Spring weather means fresh, light flavours and minimal time spent in the kitchen. Shannon recently stopped by Global News to share our easy but delicious recipe for a compressed watermelon, heirloom tomato and halloumi salad that you can make at home this spring and summer. Watch the clip and see the recipe below!

 

 

Compressed Watermelon, Heirloom Tomato and Halloumi Salad

Ingredients

Salad:
1/8th Watermelon
1 pkg Halloumi
8-10 heirloom cherry tomatoes
3-4 mint leaves
6-8 micro Greens
1/2 Lemon
1 tbsp yuzu pearls
Olive oil

Minted Pea Purée:
1/2 handful fresh mint
1 cup fresh spring peas
1/2 lemon, squeezed
1 pinch sea salt
1 teaspoon Olive oil

Method

Cut watermelon into rectangle cube about 8×4- Place in ziplock bag with no air and put between two heavy books in fridge overnight.

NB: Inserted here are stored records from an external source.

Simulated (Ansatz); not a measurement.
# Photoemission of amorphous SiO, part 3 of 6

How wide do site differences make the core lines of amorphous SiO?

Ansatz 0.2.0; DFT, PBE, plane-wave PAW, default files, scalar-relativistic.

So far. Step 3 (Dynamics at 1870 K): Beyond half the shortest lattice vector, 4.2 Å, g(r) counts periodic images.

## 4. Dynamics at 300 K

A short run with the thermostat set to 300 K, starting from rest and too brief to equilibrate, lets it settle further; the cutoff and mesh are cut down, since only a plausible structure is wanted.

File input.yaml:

Once compressed, cut watermelon into 1 inch cubes, set aside. Half the cherry tomatoes and set aside. In a pan ( cast iron grill mark if you have it) on medium high heat- Add a little olive oil and add halloumi once hot, pan fry 2 mins on each side or until warm- add one squeeze of lemon and leave in pan 15-30 seconds until lemon evaporates. Set aside and cool and then cut into 1 inch cubes.

Meanwhile, in a blender, combine mint, peas, lemon, sea salt and olive oil and blend until the mixture becomes a smooth purée.

Plating

Arrange cubes of alternating watermelon and halloumi in a half semi circle on plate, place cherry tomatoes in between the spaces, add in torn mint leaves and micro greens to the top, artfully. Place the purée in a piping bag or use a spoon to create dots of dressing next to the “salad”. Finish with Yuzu Pearls and serve immediately.